Forum One's user experience philosophy has long been "test early and often." However, we often find that usability testing is seen as a rather expansive mini-project at a particular point in the development lifecycle. Too often, we’ve found ourselves writing usability testing scripts and recruiting letters that require approval of the client before testing. The usability test sessions are usually crammed into a one- or two-day period with six to eight users. The sessions are often followed by crafting a report complete with observations and videos to convince stakeholders that some level of change is required.
This process is focused on gaining stakeholder buy-in and establishing credibility as a designer, but it does not result in the best product. It places too much importance on one activity and limits what you can learn about how a website/application meets an audience's needs.
A Better Approach
Recently we've found great value in having our Agile sprint cadence include a few hours of sharing our prototypes with users. We simply show the users whatever we have—storyboards, a clickable prototype, or functional code—and watch them interact with it while asking lots of questions.
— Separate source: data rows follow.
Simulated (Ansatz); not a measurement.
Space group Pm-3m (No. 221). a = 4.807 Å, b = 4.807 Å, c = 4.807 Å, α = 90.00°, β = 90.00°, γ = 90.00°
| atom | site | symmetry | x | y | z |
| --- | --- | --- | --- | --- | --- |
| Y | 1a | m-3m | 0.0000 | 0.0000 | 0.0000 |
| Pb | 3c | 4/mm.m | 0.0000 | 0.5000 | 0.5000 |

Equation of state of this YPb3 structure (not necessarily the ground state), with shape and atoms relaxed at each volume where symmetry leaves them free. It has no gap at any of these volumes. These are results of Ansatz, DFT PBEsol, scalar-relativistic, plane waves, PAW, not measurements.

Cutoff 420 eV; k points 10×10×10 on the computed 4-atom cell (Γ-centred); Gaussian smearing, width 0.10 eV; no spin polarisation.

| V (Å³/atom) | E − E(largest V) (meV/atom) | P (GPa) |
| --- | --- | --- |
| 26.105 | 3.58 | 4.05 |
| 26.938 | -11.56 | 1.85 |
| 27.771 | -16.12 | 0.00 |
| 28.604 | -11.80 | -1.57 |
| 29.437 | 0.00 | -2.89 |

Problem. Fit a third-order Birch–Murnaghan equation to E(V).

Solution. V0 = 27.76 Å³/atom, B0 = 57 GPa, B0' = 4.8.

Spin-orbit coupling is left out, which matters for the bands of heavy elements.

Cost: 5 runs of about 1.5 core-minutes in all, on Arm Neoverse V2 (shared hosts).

These pre-scheduled sessions ensure that we have time built into our design and development process every two weeks to evaluate how well we are meeting users' goals, needs, and expectations. They also ensure that we are focused on improving the product, rather than adding features or spending a large amount of the project’s budget on documentation that will never be referenced once the website or application launches.
Keep It Lean
In larger usability studies, the output is usually a report documenting the findings and, perhaps, includes recommendations. In our design and development approach, however, rather than focusing on a client “deliverable,” our focus is on product improvement and iteration. We do document our findings in brief, one- to two-page memos that can be accessed by any member of the team to reflect on our design decisions.
A Few Examples
On a recent large-scale online community project, our initial research (surveys, interviews, and stakeholder conversations) suggested a very extensive feature set for events within the community. Our assumption was that events had to allow for document sharing, a robust invitation and RSVP system, and continued communication among attendees after the in-person event expired. During our prototyping phase, we realized that users actually only required an event listing and invitation portion. They could use a group feature to share documents and hold discussions. By discovering the issue in usability testing, we were able to simplify the system and offer better support to our users.
On a different project, our nonprofit client was offering consulting services for free. Naturally, we assumed this was a good thing and that it should be highlighted on the website. In fact, we emphasized these FREE services everywhere on the site. Usability testing, however, revealed that the use of the word “free” created credibility issues with members of our target audiences. Most of the participants did not want to register for the services because the “free” promise seemed too good to be true. By conducting usability tests with real content, we were able to adjust our copy-writing.
For a similar cost of a larger usability study with formalized deliverables, we’ve found that we can include several rounds of usability testing into every project. Furthermore, because we are testing the product several times, we are able to discover opportunities that would have gone unnoticed if we had only tested once.